Module 2: Assignment 2: Errors in Reasoning
Critical Thinking: Common Sense & Everyday Life | HUM440 A01
We all get to have errors in reasoning during our life spam. Every one of us has a different belief and opinion during a situation and we all defend them no matter how reasonable or unreasonable they really are. There are times where we even refuse to listen to a peer, colleague, and supervisor and so on that my have evidence behind their opinion. It is normal for us to commit errors while in an argument and we always want to be right or believe that we have the best things and according to Ruggiero, Psychologists classify people as egocentric or ethnocentric (Ruggiero, 2007, p. 89). For this assignment I chose the following topic to describe claims that we commonly make, “Should the use of camera phones be banned in gyms or other locations?” There are different opinions when it comes to this subject since many are for and others are against.
We find different types of errors through our life span. Some of them we are able to recognize as: Errors of perspective, errors of procedure, errors of expression and errors of reaction. Errors of perspective could be described as a partial lenses, instead of being complete on our noses, these actually occupy our minds and are disposed to to one or more errors, we could be sure that these will work their mischief more or less constantly (Ruggiero, 2007). On errors of procedure, they are a form of seeking only evidence that will confirm that they are bias, another form that could occur with this error is when the evidence is presented to you it will challenge your own bias beliefs band you will choose the best interpretation that will favor your bias belief (Ruggiero, 2007). Errors of expression are errors that occur when expressing our views to others, either orally or in writing (Ruggiero, 2007). This error is when we contradict, argue in a circle, mistake authority, make a statement meaningless, become with a false comparison, and make an irrational petition (Ruggiero, 2007). Finally, we have the errors of reaction that occur after we express our ideas and the others critique or challenge them
For this assignment I chose: “Should the use of camera phones be banned in gyms or other locations?”

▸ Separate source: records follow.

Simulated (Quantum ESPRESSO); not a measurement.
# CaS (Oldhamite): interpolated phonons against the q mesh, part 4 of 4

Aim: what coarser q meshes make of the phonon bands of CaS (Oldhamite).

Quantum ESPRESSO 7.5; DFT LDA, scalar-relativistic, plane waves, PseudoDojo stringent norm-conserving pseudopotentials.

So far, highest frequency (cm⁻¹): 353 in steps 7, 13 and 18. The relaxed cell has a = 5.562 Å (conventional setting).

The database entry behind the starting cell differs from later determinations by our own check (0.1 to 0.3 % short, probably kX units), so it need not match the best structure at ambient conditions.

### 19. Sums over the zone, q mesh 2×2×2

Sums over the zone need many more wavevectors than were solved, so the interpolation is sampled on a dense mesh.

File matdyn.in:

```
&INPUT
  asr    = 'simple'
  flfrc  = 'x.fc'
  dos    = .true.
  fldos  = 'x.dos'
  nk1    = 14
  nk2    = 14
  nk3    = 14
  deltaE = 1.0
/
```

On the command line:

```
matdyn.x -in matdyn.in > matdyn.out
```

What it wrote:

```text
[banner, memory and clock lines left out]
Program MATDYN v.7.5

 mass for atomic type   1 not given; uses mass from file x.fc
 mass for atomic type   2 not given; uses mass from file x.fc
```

The common claims about this subject might be:
People have had camera phones at gyms for a while and there was never any argument about the subject.
Most people have not taken any photos without the consent of any individual, so why camera phones should be banned? Normally people only take pictures of themselves and not other. Some people will be careful to try an respect others privacy.
Taking pictures can track the individual’s progress. That shows the results of their hard work outs.
The errors they represent could be:
People have had camera phones at the gym all the time and there is no one arguing about the subject. (Rushed conclusion).
Most people have not taken any photos without the consent of any individual, so why camera phones should be banned? (Bias against change, false analogy)
Taking pictures can track the individual’s progress. That shows the results of their hard workouts. (Contradiction, double standard)
The argument presented has not sufficient evidence to prove the conclusion that us why it could be an error of hasty conclusion, for example there could be certain people who are against the camera phones in a gym and the conclusion states the opposite.
Should the use of camera phones be banned in gyms or other locations? Even though this very tuff topic due to everyone has his or her opinion when it comes to this topic. I don’t believe that they should be banned but there should be some type of limits. People should have common sense and obviously not take pictures of anyone else in there and respect their privacy. Maybe taking pictures in the locker rooms should not be allowed. But outside of the locker rooms should be allowed since the majority of things around will be machines.